Performance Management Practices: It’s not an HR ‘Thing’ – Its ‘The’ way of managing business

 This is the first in a series of three articles on Performance Management Practices prepared for The Stabroek Business by the Mersu Caribbean Consulting Group, a Trinidad and Tobago-based Image Management, Public Relations and Business Consulting Group 

By Averil Williams   

The current global recession has forced companies worldwide; to take a step back and utilize their analytical lenses to relook the way performance management is handled, and to enhance the methods that are used in conducting business. Business leaders are aware, this approach will deliver achievement of the desired performance that is needed to sustain yields in productivity and human performance. When married with factors that drive results this technique ensures strategic objectives are realized. The result is an effective system instituted to manage performance and implement change.

Have you ever heard or uttered this question before? “Why can’t Human Resource (HR) solve the problem of performance management?” The truth is, performance management is not an HR problem; it is an organizational problem. As an Organization Development Analyst and Performance Improvement Consultant, I’ve been auditing and evaluating business management systems for many years. I find it odd that employees and upper management alike talk about performance management as having its place in the Human Resource Depart-ment, separate and apart from the “Real World” of managing business.
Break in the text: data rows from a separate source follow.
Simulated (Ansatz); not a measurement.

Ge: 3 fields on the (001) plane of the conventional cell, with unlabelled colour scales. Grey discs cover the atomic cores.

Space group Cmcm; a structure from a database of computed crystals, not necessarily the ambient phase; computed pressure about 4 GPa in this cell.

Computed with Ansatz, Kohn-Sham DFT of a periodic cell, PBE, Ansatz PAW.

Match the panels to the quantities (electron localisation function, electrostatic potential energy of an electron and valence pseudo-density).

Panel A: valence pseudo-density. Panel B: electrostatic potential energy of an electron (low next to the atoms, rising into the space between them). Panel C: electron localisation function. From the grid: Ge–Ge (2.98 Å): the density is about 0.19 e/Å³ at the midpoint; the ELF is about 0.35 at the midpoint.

The reality is, Performance management is the day-to-day responsibility of everyone within the organization, especially managers and supervisors. Human resource can provide templates and models, execute training, and offer advice, but the HR community should not assume sole responsibility for what is an important aspect of managing an organization from the Executive to the ‘Shop-floor’ level; this should be an inclusive process.

What is Performance Management?

Performance Management is a disciplined approach to understanding, monitoring and managing drivers of performance of organizations. So what exactly is performance management? The basic idea of performance management is to balance resources and targets on one hand and efficiency and quality on the other, as well as possible, and to ensure that the desired effects are cost-efficiently.

Basically Performance Management is:

●  Clarification of vision and strategy across silos

●  Translation of strategy into operational terms using scorecards

●  Comprehension and alignment of multiple perspectives, all of which are vital to the institution

● Alignment of internal activities with the strategic plan

● Fostering employee abilities and commitment to objectives

● Defined measures of performance and target called key performance indicators

●  Driving Decisions Based on Data

● Easy accessibility to “single version of truth” by all information consumers using performance reports and effective meeting structures

● Line-of-sight across business processes to the status and trends key performance indicators

● Culture of using information in the planning and decision-making process.

The Need for Performance Management

Organizations succeed when resources, both human and capital work together to achieve a common goal. This is also true for performance measurement, which includes establishing operating strategies, defining processes that contribute to the plans in place, evaluating and communicating the results to improve performance.

The common component to measure, account for, and improve performance is timely access to accurate information. This means access to information that contains details for staff while providing summary information, trends, and analytics for operations to management and visibility into progress towards institutional goals and objectives at the executive level.

In studying the system of Performance Management, it is plain to see that it is based on the principles of Alignment, Process Thinking and Practicability. The system starts at the Executive or ‘strategic level’ to determine external measures driven by stakeholder perspectives of the organization’s performance. The system then works through the organization to align organizational and operational measures with this focus. A set of Key Performance Indicators operates at the ‘tactical level’ enabling prediction and management of organizational performance. At the ‘operational level’, measures are utilized for monitoring, control and improvement of the way in which the organization creates and delivers its products and services.

Getting Performance Management to Work Requires a Clear, Concise and Known Business Strategy

Performance management practices have been the source of dissatisfaction and criticism for decades. New approaches and the adoption of technology have failed to quiet the critics.  There are many questions surrounding the importance practice. Why the dissatisfaction at all levels? What are the critical factors in getting it to work? The answer is simple, one of the reasons that performance management fails to produce tangible business results is because the process is not connected with overall business strategies and objectives. One of the more common reasons that the process isn’t connected to policy is that the employed within the organization – including its leaders – can’t provide a clear and concise explanation of what the strategy is: It’s a dirty little secret: Most executives cannot articulate the objective, scope, and advantage of their business in a simple statement. If they can’t, neither can anyone else.

Here is an analogy that was presented in last year’s April Harvard Review titled,  “Can You Say What Your Strategy Is?” :

Think of a major business as a mound of 10,000 iron filings, each one representing an employee. If you scoop up that many filings and drop them onto a piece of paper, they’ll be pointing in every direction. It will be a big mess: 10,000 smart people working hard and making what they think are the right decisions for the company—but with the net result of confusion. Engineers in the R&D department are creating a product with “must have” features for which (as the marketing group could have told them) customers will not pay; the sales force is selling customers on quick turnaround times and customized offerings even though the manufacturing group has just invested in equipment designed for long production runs; and so on.

If you pass a magnet over those filings, what happens? They line up. Similarly, a well-understood statement of strategy aligns behavior within the business. It allows everyone in the organization to make individual choices that reinforce one another, rendering those 10,000 employees exponentially more effective and productive.